Fashion retailer beat market expectations for second consecutive quarter.
Next (NXT) shrugs off retail gloom with 12% jump in online sales
- Shares react with an 8% rise is early trading.
- Retailer raises full year profit guidance from £715mn to £725mn.
- While shares trade at highest point for 12 months, we maintain our ‘hold’ recommendation.
Established high street fashion retailer Next had some good news for the market this morning as it reported better than expected sales and raised its full-year guidance for both profits and sales. Full price sales in the period increased by 4% compared to expectations of just 0.5%. Online sales rose by a decent 12% which helped to offset the 4.2% drop in sales at its physical stores. The company warned that an exceptional performance in July was not likely to be repeated but still raised its full year profit guidance from £715mn to £725mn and full-year sales growth from 1.7% to 2.6%.

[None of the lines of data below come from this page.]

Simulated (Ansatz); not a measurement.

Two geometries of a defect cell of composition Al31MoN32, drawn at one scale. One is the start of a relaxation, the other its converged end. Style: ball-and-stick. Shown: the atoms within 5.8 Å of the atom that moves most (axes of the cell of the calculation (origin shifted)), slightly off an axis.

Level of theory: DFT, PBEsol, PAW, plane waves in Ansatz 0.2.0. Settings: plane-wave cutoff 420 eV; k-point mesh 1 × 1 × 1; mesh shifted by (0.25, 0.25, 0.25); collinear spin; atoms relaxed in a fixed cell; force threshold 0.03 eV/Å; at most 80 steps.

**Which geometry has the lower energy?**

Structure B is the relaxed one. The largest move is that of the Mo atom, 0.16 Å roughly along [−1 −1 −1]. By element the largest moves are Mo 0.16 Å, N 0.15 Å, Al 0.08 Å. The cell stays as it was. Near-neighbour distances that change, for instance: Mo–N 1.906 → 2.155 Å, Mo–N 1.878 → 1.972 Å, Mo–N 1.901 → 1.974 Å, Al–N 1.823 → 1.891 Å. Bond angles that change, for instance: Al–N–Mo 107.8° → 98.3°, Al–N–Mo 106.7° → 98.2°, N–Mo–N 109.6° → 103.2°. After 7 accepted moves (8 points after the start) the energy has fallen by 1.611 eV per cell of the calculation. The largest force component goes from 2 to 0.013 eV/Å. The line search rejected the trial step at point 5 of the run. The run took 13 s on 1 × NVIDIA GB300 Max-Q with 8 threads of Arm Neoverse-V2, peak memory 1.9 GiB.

These are strong figures from Next, the second consecutive quarter in which they’ve beaten expectations, so it was not surprising to see the shares respond in early trading with an 8% rise. Although they were boosted to some extent by the end of season sale they do indicate trading has improved for the company and defy some recent poor retail sales data.
Our View on Next - Hold
The shares are trading at their highest point for a year but we retain our ‘hold’ recommendation thanks to its strong online sales and good management.